The Grafana Enterprise Metrics gateway is a service target. It can proxy requests to other Grafana Enterprise Metrics microservices. You can also use it for client-side load balancing of requests proxied to the distributors.

Configuration

The gateway has its own configuration block in the Grafana Enterprise Metrics configuration files.

yaml
gateway:
  proxy:
    default: <backend_proxy_config>
    [ admin_api: <backend_proxy_config> ]
    [ alertmanager: <backend_proxy_config> ]
    [ compactor: <backend_proxy_config> ]
    [ distributor: <backend_proxy_config> ]
    [ graphite: <backend_proxy_config> ]
    [ ingester: <backend_proxy_config> ]
    [ query_frontend: <backend_proxy_config> ]
    [ ruler: <backend_proxy_config> ]
    [ store_gateway: <backend_proxy_config> ]
}

You can also use flags to configure the gateway. Each flag is the path to the equivalent configuration field joined by the period (.) character and with underscores (_) replaced with dashes (-). For example, use the flag --gateway.proxy.store-gateway.url=<store-gateway url> to configure the store-gateway backend proxy URL.

<backend_proxy_config>

A backend_proxy section specifies the URL of the backend to be proxied.

yaml
url: <url> | default = <gateway.proxy.default.url>

Client-side load balancing

If you use a backend proxy URL beginning with dns:///, it creates a gRPC proxy with client-side round-robin load balancing instead of the default HTTP reverse proxy. To configure client-side load balancing for requests to the distributors, set the gateway.proxy.distributor.url to dns:///<distributor service>.

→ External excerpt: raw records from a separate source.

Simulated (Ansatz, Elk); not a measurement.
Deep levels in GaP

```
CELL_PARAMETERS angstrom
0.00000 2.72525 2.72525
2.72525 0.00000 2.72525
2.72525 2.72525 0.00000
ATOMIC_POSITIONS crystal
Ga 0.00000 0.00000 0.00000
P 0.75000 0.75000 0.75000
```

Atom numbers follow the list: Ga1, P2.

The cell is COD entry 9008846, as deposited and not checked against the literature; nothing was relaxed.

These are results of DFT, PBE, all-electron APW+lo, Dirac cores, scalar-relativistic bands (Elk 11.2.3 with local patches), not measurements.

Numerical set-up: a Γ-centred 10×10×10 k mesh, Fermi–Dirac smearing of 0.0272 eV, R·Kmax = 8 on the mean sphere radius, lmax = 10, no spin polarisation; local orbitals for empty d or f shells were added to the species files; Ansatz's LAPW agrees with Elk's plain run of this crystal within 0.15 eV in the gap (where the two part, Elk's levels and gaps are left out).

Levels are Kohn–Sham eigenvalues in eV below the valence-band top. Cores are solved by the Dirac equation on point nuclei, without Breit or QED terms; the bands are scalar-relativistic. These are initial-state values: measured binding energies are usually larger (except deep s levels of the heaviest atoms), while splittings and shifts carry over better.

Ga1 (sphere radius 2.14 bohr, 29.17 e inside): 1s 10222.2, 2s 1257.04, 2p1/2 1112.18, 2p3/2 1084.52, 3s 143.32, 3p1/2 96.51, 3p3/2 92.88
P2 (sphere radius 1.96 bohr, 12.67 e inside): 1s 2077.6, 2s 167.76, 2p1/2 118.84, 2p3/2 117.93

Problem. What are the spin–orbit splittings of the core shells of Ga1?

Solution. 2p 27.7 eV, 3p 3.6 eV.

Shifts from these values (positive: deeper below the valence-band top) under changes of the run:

Note: There are three / characters in the preceding DNS URL meaning that you are using the default DNS authority. For details about DNS URLs, refer to RFC 4501.

Client-side load balancing is useful in ensuring that distributors are evenly loaded with requests. Prometheus remote-write clients use HTTP persistent connections, also known as HTTP keep-alive, to re-use a single TCP connection for multiple requests and responses resulting in reduced latency for subsequent requests.

Kubernetes Services are not load balancers; initial TCP connections are made using a random endpoint but once the connection is established, the same remote-write client will talk to the same distributor server for its lifetime. This can mean an uneven load for your distributors and worse cluster performance overall.

The Grafana Enterprise Metrics gateway solves this problem by exposing an HTTP server for receiving the client requests but using gRPC to talk to the distributors. The gRPC proxy maintains a list of endpoints returned from the DNS lookup and keeps persistent connections to each one. The proxies are also configured to perform per request client-side load balancing across the endpoints resulting in the best of persistent connections without the issues presented in the preceding paragraph.